Based on my 30-year perspective as a property owner along Hennepin Avenue with a background in transportation planning, this is a solution looking for a problem. The Lowry Hill and Uptown Special Service District Advisory Boards unanimously recommended that Public Works develop a new plan, and virtually every business on Hennepin Avenue is opposed to the current plan.
The plan starts with a simplistic assumption that by limiting left-turn options with freeway-style medians and signs one can reduce a busy two-lane road to one lane and not suffer the consequences. Public Works has projected that there will be significant volumes of traffic detouring through neighborhoods to avoid congestion on Hennepin Avenue. A review of the project by Loucks Engineering found that the plan will result in major congestion issues affecting users of Hennepin Avenue and the surrounding neighborhoods. Once the project is implemented, with traffic cutting through their neighborhoods and parking becoming harder to find, residents will likely ask who was responsible for it.
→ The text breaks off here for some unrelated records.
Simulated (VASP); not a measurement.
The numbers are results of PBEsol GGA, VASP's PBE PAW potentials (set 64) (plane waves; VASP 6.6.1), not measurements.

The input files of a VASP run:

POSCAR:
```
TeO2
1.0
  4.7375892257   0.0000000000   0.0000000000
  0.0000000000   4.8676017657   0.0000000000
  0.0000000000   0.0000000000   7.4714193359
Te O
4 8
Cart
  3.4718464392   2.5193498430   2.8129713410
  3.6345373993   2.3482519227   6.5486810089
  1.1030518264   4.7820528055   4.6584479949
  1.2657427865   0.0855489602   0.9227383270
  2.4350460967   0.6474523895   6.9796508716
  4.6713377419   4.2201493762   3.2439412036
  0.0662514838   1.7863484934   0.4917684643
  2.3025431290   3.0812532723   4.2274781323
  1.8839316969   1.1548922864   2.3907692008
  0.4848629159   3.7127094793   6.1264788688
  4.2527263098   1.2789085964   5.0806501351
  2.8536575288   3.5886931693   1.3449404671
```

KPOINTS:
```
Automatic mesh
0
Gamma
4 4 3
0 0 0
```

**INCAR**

I agree with the need to consider and address climate change, which has been a key theme by supporters of the plan.
At the Public Works and Infrastructure Committee meeting on May 19, City Council Member Elliott Payne stated in support of dedicated 24-hours-per-day, seven-days-per-week bus lanes that the "scale of the climate change requires a fairly significant scale of the policy solution," and Council Member Robin Wonsley Worlobah expounded that "my office is a huge proponent of the Green New Deal."
If these council members are truly sincere about the need to prioritize climate change and implement the city's policy to address it, they should vote against the plan, since the Metropolitan Council reported, in Table 12 on page 31 of its draft 2040 Transportation Policy Plan Amendment, that its proposed bus-rapid transit lines will increase greenhouse-gas emissions.